Whitewater township embraces township 108, range 10, and is in the extreme northwestern part of Winona county.
It borders on the fertile Greenwood prairie in Wabasha county. Whitewater is bounded on the north and west by Wabasha
county, on the east by Mt. Vernon township, and on the south by Elba township. There are two principal valleys
- Whitewater valley and Beaver creek valley. Whitewater valley is six miles long, and extends north and south through
the township. It is traversed by Whitewater river, which enters the township on section 35 and leaves it on section
1. This river attains an average width of forty feet and a depth of three feet. Beaver valley extends almost east
and west; it is four miles long and traversed by Beaver creek. This creek rises in section 19, flows east, and
empties into Whitewater river at the village of Beaver on section 15.
Organization. Whitewater was organized May 11, 1858. The officers elected at that time were: Supervisors, Sheldon
Brooks (chairman), Cyrenus Metcalf and S. Putnam; clerk, S. W. Johnson; assessor, G. W. Melendy; collector, John
Cook; overseer of the poor, George Stonning; justices of the peace, James McHench and S. A. Putnam; constables,
Obed Metcalf and A. P. Putnam. The citizens voted to change the name from Whitewater to Beaver, but their act was
not ratified by the commissioners.
Early Settlers. In July, 1852, John Cook made a claim in Whitewater valley about a mile above Whitewater Falls.
He lived there during the winter. His brother, David Cook made a claim in the same vicinity and occupied it the
following year. In 1854, several took up claims. They are said to have been Stephen Covey, F. C. Putnam, Wm. J.
Dooley, Wm. Woods and Albert Scrivens.
Land Office Records. The first claims to land in Whitewater township were filed in 1855. Those who filed that year
were as follows, the section being given first, the name of the claimant next, and the date of filing last. In
case the settler had land in more than one section, only one ection is here noted.

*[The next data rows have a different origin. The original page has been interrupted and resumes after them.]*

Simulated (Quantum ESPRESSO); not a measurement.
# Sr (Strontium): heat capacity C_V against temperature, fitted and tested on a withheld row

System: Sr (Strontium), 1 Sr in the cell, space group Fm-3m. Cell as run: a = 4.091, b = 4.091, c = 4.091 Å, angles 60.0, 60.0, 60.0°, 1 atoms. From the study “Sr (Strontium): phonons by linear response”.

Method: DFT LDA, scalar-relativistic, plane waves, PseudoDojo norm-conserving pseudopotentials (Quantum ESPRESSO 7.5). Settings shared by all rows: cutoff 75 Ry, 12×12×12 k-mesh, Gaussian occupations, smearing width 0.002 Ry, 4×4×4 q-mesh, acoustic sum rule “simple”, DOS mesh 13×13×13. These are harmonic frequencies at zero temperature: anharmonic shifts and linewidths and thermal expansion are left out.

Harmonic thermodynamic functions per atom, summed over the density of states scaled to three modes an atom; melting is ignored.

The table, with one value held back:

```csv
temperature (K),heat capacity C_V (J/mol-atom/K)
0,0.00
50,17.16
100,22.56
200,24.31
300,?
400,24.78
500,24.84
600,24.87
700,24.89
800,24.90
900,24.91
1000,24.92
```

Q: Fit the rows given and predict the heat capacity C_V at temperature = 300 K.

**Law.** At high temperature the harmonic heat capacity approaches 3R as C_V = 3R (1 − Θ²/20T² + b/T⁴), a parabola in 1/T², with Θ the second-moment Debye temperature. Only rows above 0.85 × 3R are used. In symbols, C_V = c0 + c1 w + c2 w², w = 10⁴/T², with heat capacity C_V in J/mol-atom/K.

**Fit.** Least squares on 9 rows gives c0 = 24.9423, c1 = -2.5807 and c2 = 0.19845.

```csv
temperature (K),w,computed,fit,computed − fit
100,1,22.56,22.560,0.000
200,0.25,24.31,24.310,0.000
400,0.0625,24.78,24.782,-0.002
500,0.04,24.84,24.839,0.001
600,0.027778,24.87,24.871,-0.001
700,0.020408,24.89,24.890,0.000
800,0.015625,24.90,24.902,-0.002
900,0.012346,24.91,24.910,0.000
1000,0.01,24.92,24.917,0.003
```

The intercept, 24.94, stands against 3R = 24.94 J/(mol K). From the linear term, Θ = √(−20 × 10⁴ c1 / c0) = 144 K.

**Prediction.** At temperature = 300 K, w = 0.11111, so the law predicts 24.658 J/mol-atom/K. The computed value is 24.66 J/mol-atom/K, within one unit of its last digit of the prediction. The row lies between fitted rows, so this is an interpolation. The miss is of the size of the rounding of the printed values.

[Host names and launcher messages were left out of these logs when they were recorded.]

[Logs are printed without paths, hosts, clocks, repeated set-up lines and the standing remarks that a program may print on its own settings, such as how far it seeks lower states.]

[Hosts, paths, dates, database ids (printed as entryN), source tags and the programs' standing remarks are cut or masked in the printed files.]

Two, Eleanor Gage, November 2; 5, C. M. Irish, October 27; 6, A, P. Foster, November 19; 7, Zachariah Williams,
October 5; J. C. Stratton, December 3; Russell W. Miner, November 19; W. Elvira and May Bradford, December 17;
8, Admiral A. Weston, October 27; Irwin W. Rollins, December 17; 14, James W. Hayes, October 24; 15, Henry B. Knowles,
November 14; Stephen Covey, October 18; Albert Hopson, October 19; 17, Luther Locke, December 17; 18, Jacob Powell,
November 13; 19, Ezra B. Eddy, November 13; William J. Dulley, November 2; James F. Nickolson, October 26; Chas.
R. Griffing, October 10; 20, Jno. S. Terry, October 26; 22, John S. Minninger, July 25; George Stoning, October
15; 23, Edwin Stoning, November 13; 26, Miles Pease, October 17; Cyrenus Metcalf, October 13; 27, Nathaniel Warner,
October 15; Orville E. Wright, October 16; 29, Isaac Bancroft, September 25; 3D, Daniel McCarthy, November 14;
John F. Ingalls, November 2; C. C. Sylvester, November 2; 31, David Jacobs, November 13; 32, William H. Ingalls,
November 20; Wesley Hill, November 2; 34, M. W. Burwell, October 17; 35, David Cook, October 17; William McHench,
November 2; John Cook, August 28. Others who are said to have taken claims at this time, but who did not file that
year are: A. J. McRay, Pliney Putnam, Lyman Young, S. A. Houck, Oliver Porter, Nathan Fisher, Wm. Vilander, Louis
Skidmore, Leonard Robinson, C. W. Buswell and David Finley.
Beaver village is located on section 15, at the junction of Beaver creek with Whitewater river. Beavers were numerous
in these streams at an early day. A large dam was built by these animals in the creek near the village; from this
came the names Beaver creek and Beaver village. The village was laid out in 1856. The proprietors were Albert S.
Hopson, Sheldon Brooks and William Duley. The first house in this locality was put up by Stephen Covey in 1854.
The first store was built in 1856 by Wm. Dooley; it was a log structure, 14 by 20 feet, and devoted to general
merchandise. Among the early residents were John Knowles, H. B. Knowles, Dr. Sheldon Brooks and J. W. Hayes. The
first blacksmith shop was built by Carl Pope in 1856. The first death was that of Stephen Covey, who died in 1857,
and was buried on his farm, on the southeast quarter of section 15. The first birth was that of Cora Knowles, born
February 16, 1856. The first marriage was that of Laura Covey to John Cheney in 1856. A private school was kept
in the house of Carl Pope in 1857. It was taught by Sarah Pope, and had an attendance of perhaps twenty five pupils.
A sawmill was built on Beaver creek, on section 16, in 1856, by Carleton and Gardner Malindy. It was a very crude
affair at first. A hollow log was pressed into service and used as a flume In 1857 it was converted into a gristmill
with one run of burrs. A hotel was built in Beaver in 1865 by David Jecobis.
Beaver is located six miles southwest of Minneiska. It has a school, a town hall, a public square, a mill, a store
and three churches.
Whitewater Falls was platted in 1857. the proprietors being Learned Robinson, Miles Pearce, Cyrenus Metcalf and
Daniel Perry. It is situated in sections 26 and 27, on Whitewater river.